It more or less doesn't matter because it's so small, relative to wavelength. As such, a lumped element model is valid.
You can make a conjecture to that effect by looking inside your antenna tuner (or really, a lot of HF equipment). Unless it's a fancy kind, there will be wires running whatever way between the components, with no attention paid to the characteristic impedance of those connections.
Think about it this way: imagine a change in voltage propagating down the line. When it encounters the balun, it will encounter some mismatched impedance, and some amount of the energy is reflected back. A very short time later (due to the very small size, relative to the balun) the same change, but reversed, which will send another reflection except opposite in phase back down the line.
If these two reflected waves occurred at exactly the same time, they would entirely cancel. In practice they aren't exactly at the same time, but since the change in phase between the two is so small (remember, tiny relative to wavelength), they almost completely cancel, and the effect is negligible.

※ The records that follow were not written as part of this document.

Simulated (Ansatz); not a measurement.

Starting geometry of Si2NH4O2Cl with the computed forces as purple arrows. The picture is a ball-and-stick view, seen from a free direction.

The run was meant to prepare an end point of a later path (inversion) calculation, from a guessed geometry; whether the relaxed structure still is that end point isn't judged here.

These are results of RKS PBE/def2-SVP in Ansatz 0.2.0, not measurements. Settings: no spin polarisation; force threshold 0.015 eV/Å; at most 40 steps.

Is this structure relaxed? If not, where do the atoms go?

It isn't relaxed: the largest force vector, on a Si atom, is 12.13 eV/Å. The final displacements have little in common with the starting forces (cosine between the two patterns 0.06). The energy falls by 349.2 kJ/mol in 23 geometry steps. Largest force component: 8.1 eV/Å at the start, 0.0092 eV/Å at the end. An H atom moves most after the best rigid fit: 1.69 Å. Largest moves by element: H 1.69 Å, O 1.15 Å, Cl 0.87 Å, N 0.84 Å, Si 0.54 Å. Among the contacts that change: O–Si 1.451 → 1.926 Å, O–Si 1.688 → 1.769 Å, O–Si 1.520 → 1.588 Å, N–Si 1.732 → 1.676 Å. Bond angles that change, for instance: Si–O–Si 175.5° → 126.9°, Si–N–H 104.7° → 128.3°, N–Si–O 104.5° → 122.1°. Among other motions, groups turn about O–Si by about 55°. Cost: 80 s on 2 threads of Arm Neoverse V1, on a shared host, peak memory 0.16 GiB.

The spacing of the wires does matter in a different way: there's some capacitance between them. We can incorporate that into the lumped model like this:
simulate this circuit – Schematic created using CircuitLab
The inductor and the capacitor each have some impedance, with the inductor's impedance increasing with frequency, and the capacitor's inductance decreasing with frequency. The two form a parallel LC circuit, and at the frequency where the impedances are equal, the impedance of the balun as a whole is at a maximum.
It's easy to add more turns to a balun, so achieving a sufficiently high inductance isn't too hard. But each turn also increases the area where the wires are close together, introducing additional capacitance. At some point there's so much capacitance that the associated impedance is so low it effectively makes the balun a short, making it ineffective as a balun.